Snowbound.

Most days I awaken at half past dark and spend those quiet minutes willing myself to stay in bed.  Quickly aware of the adrenaline coursing through my veins, I eschew the urge to bundle up and pound it all out on the pavement. That habit has taken its toll on my body.  These days I try to focus on the breath and being kind to myself.

Think in kindness.

Stop overthinking.

Worry about this day only.

Surrender needing answers and abide in the “what-ifs.”

In the pre dawn light I practice yoga. Practice breathing. Breathe.

Hours later, when I think I’ve come up with a checklist to make me feel in control of this life and these children, my nine year old pads downstairs, standing in my doorway announcing that we have a snow day.

My eleven and thirteen year old daughters yell down, asking if they can make blueberry and chocolate chip pancakes for breakfast.

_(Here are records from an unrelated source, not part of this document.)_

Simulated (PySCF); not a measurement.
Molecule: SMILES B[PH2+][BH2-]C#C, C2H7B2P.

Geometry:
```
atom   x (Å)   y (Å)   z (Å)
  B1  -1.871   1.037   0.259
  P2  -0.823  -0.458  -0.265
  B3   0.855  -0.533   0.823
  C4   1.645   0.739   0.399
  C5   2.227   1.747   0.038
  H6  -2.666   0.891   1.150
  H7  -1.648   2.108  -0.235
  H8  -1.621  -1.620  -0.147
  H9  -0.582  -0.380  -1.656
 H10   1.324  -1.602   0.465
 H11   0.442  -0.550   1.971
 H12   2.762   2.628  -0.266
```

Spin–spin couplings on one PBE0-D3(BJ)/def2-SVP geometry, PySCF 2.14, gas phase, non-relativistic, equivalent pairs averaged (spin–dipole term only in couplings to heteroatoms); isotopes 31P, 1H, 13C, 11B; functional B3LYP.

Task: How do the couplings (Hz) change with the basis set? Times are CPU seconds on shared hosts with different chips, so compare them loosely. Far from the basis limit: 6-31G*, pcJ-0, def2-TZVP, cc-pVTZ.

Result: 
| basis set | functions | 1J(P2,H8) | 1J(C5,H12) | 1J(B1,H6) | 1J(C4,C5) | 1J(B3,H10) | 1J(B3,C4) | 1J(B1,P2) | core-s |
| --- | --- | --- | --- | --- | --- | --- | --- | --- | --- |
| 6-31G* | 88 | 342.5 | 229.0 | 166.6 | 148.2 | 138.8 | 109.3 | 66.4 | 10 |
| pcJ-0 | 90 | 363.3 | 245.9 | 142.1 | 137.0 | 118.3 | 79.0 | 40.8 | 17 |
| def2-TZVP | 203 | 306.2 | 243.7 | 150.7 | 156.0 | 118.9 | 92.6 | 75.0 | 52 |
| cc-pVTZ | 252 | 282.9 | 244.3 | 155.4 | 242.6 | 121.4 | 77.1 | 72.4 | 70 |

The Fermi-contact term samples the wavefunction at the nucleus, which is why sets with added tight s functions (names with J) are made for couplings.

My eight year old informs me that he will NOT be reading today . . . after all, he’s off for the day, as my fourteen year old soundly sleeps away yet another active morning.

So, we make pancakes. We break out a jigsaw puzzle, the “back of the basement” roller skates, Sudoku puzzles, and the music practice books. I search for the spaces in between to find moments of harmony to which I cling, and practice to let all the rest go . . . and it’s only 11 am.

I breathe, all the while incredulous that I  ever home schooled.